Monday, June 22, 2009

Reflecting on a disturbing statistic

There has been quite a bit of buz concerning the latest stats about the number of young people raised in the church who abandon the church and even the faith once they graduate from high school. In light of these trends Kimberly Wagner over at True Woman has posted some thoughts for the church to consider.

    • 69–94 percent of Christian youth forsake their faith after leaving high school.
    • An additional 64 percent loss after college graduation.
    • 75 percent loss of students from The Assemblies of God churches within one year of high school graduation.
    • 88 percent loss of students from churches within the Southern Baptist Convention.
    • 94 percent fallout within two years of high school graduation was reported by Josh McDowell Ministries.1
  • What is the problem?

    A heavy burden for the next generation of Christian leaders caused my husband to spend an extended period seeking God's guidance and direction for insight into this growing trend. What he came away with resulted in (for us) a completely new approach toward ministry.

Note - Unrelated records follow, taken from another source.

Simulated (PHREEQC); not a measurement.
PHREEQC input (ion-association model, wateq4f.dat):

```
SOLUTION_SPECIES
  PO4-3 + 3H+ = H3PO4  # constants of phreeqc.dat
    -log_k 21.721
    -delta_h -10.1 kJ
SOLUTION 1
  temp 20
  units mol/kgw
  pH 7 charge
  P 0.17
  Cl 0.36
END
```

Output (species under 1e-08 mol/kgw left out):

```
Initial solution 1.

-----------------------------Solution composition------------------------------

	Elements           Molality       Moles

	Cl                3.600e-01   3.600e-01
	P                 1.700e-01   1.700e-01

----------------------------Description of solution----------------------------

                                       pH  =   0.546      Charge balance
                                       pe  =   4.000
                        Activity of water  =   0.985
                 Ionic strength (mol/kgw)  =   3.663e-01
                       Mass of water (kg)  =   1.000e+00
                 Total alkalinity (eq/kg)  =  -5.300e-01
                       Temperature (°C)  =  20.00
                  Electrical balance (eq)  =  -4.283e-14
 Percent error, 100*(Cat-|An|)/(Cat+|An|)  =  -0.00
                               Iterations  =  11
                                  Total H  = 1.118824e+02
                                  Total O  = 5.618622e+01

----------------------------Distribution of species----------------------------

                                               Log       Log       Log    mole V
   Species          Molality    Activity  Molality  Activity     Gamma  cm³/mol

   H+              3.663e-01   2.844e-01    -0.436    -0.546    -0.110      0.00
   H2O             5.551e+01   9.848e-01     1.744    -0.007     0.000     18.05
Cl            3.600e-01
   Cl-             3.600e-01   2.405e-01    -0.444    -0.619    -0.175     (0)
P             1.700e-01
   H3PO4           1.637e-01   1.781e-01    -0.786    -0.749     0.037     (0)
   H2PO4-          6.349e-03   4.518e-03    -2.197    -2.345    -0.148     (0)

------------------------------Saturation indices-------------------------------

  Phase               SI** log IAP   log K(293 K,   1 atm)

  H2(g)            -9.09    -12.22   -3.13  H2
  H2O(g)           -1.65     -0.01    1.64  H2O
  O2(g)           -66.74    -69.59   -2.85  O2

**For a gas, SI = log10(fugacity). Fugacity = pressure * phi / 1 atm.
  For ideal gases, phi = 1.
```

    We grew up in the "program-driven model" of doing church. That's all we'd ever known or experienced. My husband surrendered to ministry when only 13 years old and was asked to preach a message at youth camp the very next evening! He was called to pastor his first church when he was barely 18, before he even started college. We kind of "slid into" the pattern of "doing ministry" the only way we knew how. But after seeking the Lord on His view of the church, my husband came to a few different conclusions than what we'd practiced most of our lives.

    We noticed our young families were spending more evenings attending church activities than they spent at home, often dragging young ones through the church door, rushing them into some childcare program, dashing down a hall to slip into an adult Bible study class without even having time to eat an evening meal until possibly 9:00 at night! We started counting up how many hours that our church was dividing up the family in order to have "spiritual activities." We were alarmed by what we discovered.
  • Read the entire article HERE.
What should be the church's response to this trend?

Do you think these stats are acurate? Are there any "qualifiers" for these stats? For instance, those young people who depart for only a season but return.

2 comments:

Ryan H. said...

I wouldn't be surprised if the stats are accurate (though I do suspect there are other factors at work here, too). The American church is going to dramatically shrink in the next few generations, largely because the church has done an astonishingly horrible job at preparing Christian youth. It's not just a failure of family--I'd be quicker to attribute it to a failure of the Church to provide a real education in the faith so our younger brothers and sisters have some intellectual foundation to what they hold to.

Outside of those who attend Christian schools, the Christian youth are by and large getting none of the essential philosophical and historical education through which they can really ground themselves. We give them mamby-pamby youth groups with simple Bible lessons, but that's not what they need.

The church, really, needs to become more academic, and not just from the pulpit. We need to start teaching the legacy of Christianity and Christian thought, from Irenaeus to Augustine to Aquinas to Calvin to Kirkegaard to Plantinga. We need to equip the next generation of Christians with a rigorous intellectual rooting for their faith.

If our youth does not understand Christianity, how can we expect them to combat the constant assault of a culture that strives to undermine the tenets of the faith?

Noel said...

I agree…churches might be so program driven that it is disrupting time families spend together, but the fault lies directly at the feet of the parents. The parents are given the task to disciple their children, and instead they have them so busy they are never home, and if they are home, they are watching TV or playing video games. (I’m preaching to myself here)

The reason the church has become so “program driven” is because that’s what the parents expect and maybe...even demand. The church has catered to the silent expectations of families who want programs to disciple their kids, thus alleviating their consciences’ when they realize they’ve never opened the Bible with their children. Nothing replaces parents, and when kids leave the church because they’ve never been grounded in God’s word, never been discipled, and have never seen the priority for this in the lives of their parents, they fall away from the church and sometimes reject the truth altogether.

The fault isn’t the church (although changes could be made)…the root of this begin at home. Believe me, as parent, I have massive anxiety over this. My husband and I have decided to withdraw from a church program we love to spend that night at home, eating dinner together and teaching our boys around our kitchen table. It was hard to make that break, but SO necessary.